As mentioned above, the efficient first step in the separation of the gas 22 from the liquid 18 significantly decreases the amount of liquid 18 entering the conventional gas-liquid separator 38. This allows for the use of much smaller size conventional gas-liquid separators than would have previously been possible for a given flow rate and/or flow volume.

While circular flow path 16 is shown as positioned in a vertical plane, in another embodiment the circular flow path 16 could be in a horizontal plane (see FIG. 12) or in a plane with an inclination between horizontal and vertical.

In certain embodiments, as further illustrated in FIG. 2, a phase splitter 50 is in fluid communication with flow shaping line 17 to receive the liquid 18 flow therefrom. Phase splitter 50 may be in direct fluid communication with flow shaping line 17 or may be in communication with a flow line 43 disposed between the phase splitter 50 and flow shaping line 17. In this regard, a flow line 43 may be utilized to stratify multiple liquid components within liquid 18 by stabilizing the fluid flow. For example, flow line 43 may be horizontally disposed so that liquids 18a with a first density, such as oil, separate from liquids 18b with a second density, such as water, by virtue of gravitational effects acting thereon. Alternatively, additional loops in flow shaping line 17 may be utilized to stratify the liquid components 18a, 18b.

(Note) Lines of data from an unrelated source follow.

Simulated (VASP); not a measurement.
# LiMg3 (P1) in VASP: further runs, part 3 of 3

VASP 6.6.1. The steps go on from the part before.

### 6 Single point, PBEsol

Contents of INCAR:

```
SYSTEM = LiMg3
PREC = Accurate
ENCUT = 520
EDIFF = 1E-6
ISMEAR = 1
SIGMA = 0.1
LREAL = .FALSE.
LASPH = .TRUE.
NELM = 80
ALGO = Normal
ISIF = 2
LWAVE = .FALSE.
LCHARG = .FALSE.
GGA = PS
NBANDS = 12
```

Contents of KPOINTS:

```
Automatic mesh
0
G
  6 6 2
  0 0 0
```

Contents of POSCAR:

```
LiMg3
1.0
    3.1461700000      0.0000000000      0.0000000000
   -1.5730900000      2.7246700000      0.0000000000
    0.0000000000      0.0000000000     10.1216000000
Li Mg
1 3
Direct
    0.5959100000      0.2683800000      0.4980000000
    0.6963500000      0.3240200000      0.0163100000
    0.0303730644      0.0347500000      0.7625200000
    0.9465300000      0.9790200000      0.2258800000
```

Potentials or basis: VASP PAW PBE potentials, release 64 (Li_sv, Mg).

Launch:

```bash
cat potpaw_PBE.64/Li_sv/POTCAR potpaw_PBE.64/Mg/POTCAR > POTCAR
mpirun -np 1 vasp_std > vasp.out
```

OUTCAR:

Phase splitter 50 includes a housing having a liquid inlet 52 for receipt of liquid 18, as well as a first liquid outlet 54 and a second liquid outlet 56. A weir plate, foil or similar separation mechanism 58 is disposed within phase splitter 50 to direct a portion of the liquid 18 into first outlet 54 and allow a portion of the liquid 18 to pass into second outlet 56. For example, weir plate 58 may be disposed to direct a substantial portion of liquid component 18b into first outlet 54, while allowing liquid component 18a to pass over weir plate 58 into second outlet 56. In this way, separation apparatus 10 may be used not only to separate gas from liquid, but also to separate liquid from liquid in instances where gas and multiple liquids comprise flow stream 12.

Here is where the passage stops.